An onslaught by Muammar Gaddafi’s army sparked UN calls for urgent access to the “injured and dying” yesterday as a secret British mission to contact opposition forces ended in a diplomatic fiasco.

Rebel forces traded rocket and machine-gun fire with the army as they tried to advance westwards on the Gaddafi stronghold of Sirte, but were beaten back along a dusty desert highway after suffering heavy losses.

The rebels said they had been forced to pull back from the coastal hamlet of Bin Jawad, occupied on Saturday in an advance westward on Col Gaddafi’s home town, after clashes that doctors said left two dead and around 50 wounded.

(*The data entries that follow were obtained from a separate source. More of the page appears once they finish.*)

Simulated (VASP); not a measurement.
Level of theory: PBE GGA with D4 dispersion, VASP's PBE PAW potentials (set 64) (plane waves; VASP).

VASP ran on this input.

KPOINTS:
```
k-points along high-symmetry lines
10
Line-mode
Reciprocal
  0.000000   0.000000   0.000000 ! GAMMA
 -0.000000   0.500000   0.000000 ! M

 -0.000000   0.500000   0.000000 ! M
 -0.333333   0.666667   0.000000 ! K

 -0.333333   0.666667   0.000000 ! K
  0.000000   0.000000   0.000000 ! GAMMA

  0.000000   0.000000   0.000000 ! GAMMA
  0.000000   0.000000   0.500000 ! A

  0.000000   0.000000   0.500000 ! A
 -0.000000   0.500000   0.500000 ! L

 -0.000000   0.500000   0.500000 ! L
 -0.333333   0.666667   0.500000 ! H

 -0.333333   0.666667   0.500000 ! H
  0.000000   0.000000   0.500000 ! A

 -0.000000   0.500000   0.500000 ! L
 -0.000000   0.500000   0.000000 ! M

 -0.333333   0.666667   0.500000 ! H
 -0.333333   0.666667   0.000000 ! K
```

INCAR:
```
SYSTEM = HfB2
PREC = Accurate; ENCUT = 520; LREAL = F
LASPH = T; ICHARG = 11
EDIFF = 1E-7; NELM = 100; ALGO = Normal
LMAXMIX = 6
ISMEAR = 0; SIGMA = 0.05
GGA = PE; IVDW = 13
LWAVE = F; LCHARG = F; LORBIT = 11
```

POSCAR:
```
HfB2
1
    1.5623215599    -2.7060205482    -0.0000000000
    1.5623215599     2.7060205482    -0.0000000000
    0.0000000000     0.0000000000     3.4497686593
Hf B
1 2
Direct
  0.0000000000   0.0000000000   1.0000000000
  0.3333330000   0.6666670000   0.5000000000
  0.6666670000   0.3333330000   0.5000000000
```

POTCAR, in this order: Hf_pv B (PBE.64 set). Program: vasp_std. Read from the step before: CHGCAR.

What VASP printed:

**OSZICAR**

But untold numbers of “injured and dying” in the western city of Misrata prompted a UN demand for urgent access to the civilian population repeatedly shelled by Gaddafi tanks yesterday.

“Humanitarian organisations need urgent access now,” said UN emergency relief coordinator Valerie Amos.

“People are injured and dying and need help immediately. I call on the authorities to provide access without delay to allow aid workers to help save lives,” added the UN official in a statement.

Residents of Misrata, strategically located between the capital Tripoli and Sirte, said earlier that government tanks were shelling the town and warned of “carnage” if the international community did not intervene. A rebel spokesman confirmed that Misrata was under intense fire from pro-Gaddafi forces and reported casualties, but insisted the city was still in rebel hands, denying a state television report to the contrary.

The Allibiya channel’s report that Col Gaddafi’s forces had retaken a string of strategic oil towns from the rebels was vehemently denied by the opposition.

Thousands celebrated in Tripoli with gunfire, horn-honking and flag waving after Allibiya reported that government forces had taken control of Misrata, Libya’s third city, the key oil hub of Ras Lanuf and even Tobruk near the Egyptian border.

AFP reporters in Ras Lanuf, taken by rebels early on Saturday, confirmed it was still in opposition hands despite being hit by air strikes early yesterday.

A rebel officer, Colonel Bashir al-Moghrabi, told reporters in Ras Lanuf rebels were also still in control in Zawiyah, west of Tripoli, where fierce battles took place on Saturday.

A local doctor said on Saturday there had been a “massacre” in Zawiyah and a Sky News journalist said Col Gaddafi’s forces had fired on civilians.

Libya’s Deputy Foreign Minister Khaled Kaaim told reporters in Tripoli late yesterday that the armed forces would not take the fight to the rebels.

“We are not going to engage in combat with the rebels. The order for the armed forces is to take defensive positions, and not to engage the enemy except if they go on the offensive.”

Meanwhile, wounded streaming back from Bin Jawad to Ras Lanuf said Gaddafi loyalists lured them into a trap, hiding in homes, mingling with civilians and hunkering down on rooftops before opening fire on convoys of volunteers.

A French journalist was shot in the leg, becoming the conflict’s first media casualty, but he was not believed to be seriously hurt.

Later in an apparent counter-claim, state television cited the military as saying the rebels were holding “human shields” in residential sectors of some cities.

Two attacks by lone warplanes targeted a checkpoint on the eastern edge of Ras Lanuf and a rebel camp in a former military barracks in the centre yesterday.

Rebels responded with anti-aircraft fire and there were no immediate reports of casualties, but a huge explosion was heard later in the town.

Col Gaddafi told the French weekly Le Journal du Dimanche he wanted the United Nations or African Union to probe the unrest, and promised: “We will let this panel work un­hampered.”